Noble Threewitt passed on last month at age 99. He retired from training racehorses on his ninety-sixth birthday.

Thoroughbred horse racing has a tradition of trainers staying on way past the age that most people are retired. Some won big races in their seventies and eighties.

James “Sunny Jim” Fitzsimmons, the trainer of two American Triple Crown champions, was in his eighties when he conditioned Nashua and Bold Ruler. Other Hall-of-Fame trainers have been septuagenarians when they won premier races. Ben A. Jones, born in 1882, was still helping his son Jimmy with the formidable Calumet Farm string of horses in the early 1960s. Charlie Whittingham won two Kentucky Derbys and a pair of Breeders’ Cup Classics with different horses. Mack Miller sent out Sea Hero to capture the 1993 Kentucky Derby. Woody Stephens, born in 1913, won a Kentucky Derby and five consecutive Belmont Stakes in the 1980s. Phillip G. Johnson won the Breeders’ Cup Classic in 2002 with Volponi.

All of these gentlemen are deceased with the exception of Mack Miller, who is retired. However, Hall-of-Fame trainers Alan Jerkens, D. Wayne Lukas, and Jack Van Berg are still at work, at the ages, respectively, of 81, 75, and 74. They don’t win races like they once did, but they still occasionally are to be reckoned with.

The life of an upper-echelon Thoroughbred horse trainer is a 24-hour-a-day and seven-day-a-week proposition with no real vacations. Trainers deal with equine injuries, disappointing performances by their charges, often-demanding owners, turnover of stable help, unpaid bills, long hours, and lots of travel. The aforementioned trainers did not need the money, so why did they continue on long after the minimum age for drawing social security?

Many people who live a fast-paced life, from all occupations, find upon retirement, often forced, that playing golf several days a week gets boring fast. Successful Thoroughbred horse trainers have a choice because they are not faced with a corporate policy mandating that employees leave at a certain age. The vast majority of horse trainers are independent contractors, who run their own operations. As long as they have the physical and mental capacities to do their work at an acceptable level, owners will retain their services.

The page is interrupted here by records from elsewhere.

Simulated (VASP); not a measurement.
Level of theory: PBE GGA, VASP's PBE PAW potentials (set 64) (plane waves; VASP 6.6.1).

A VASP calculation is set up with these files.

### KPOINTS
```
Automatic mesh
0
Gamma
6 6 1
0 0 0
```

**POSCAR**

For the most part, the trainers I’ve seen who are still plying their trade in their seventies or more are comparable in cognitive skills and usually physical stamina to much younger individuals. Is that why they are able to remain active or is it the other way around—they have good cognitive skills and physical stamina because they have continued to keep a schedule? Probably some of both is true.

An old adage from the Appalachian Mountains maintains that the key to a happy life is to have something to do, something to look forward to, and someone to love. Anybody training racehorses at a Hall-of-Fame level is assured of the first two at least.

Lord Palmerston, Winston Churchill, Ronald Reagan and others were fond of saying something along the lines of “there is something about the outside of a horse that is good for the inside of a man.” That has been proven to be so by some very productive seasoned-citizen trainers. Therein is a valuable lesson conveyed for all of us: find an occupation that you would choose as an avocation and you will never truly work a day in your life. 

Cavalryman and racehorse owner Churchill also opined that “no hour of life is wasted that is spent in the saddle.” Churchill and Reagan, avid horsemen, were the oldest people to be elected to head their governments and both lived into their nineties.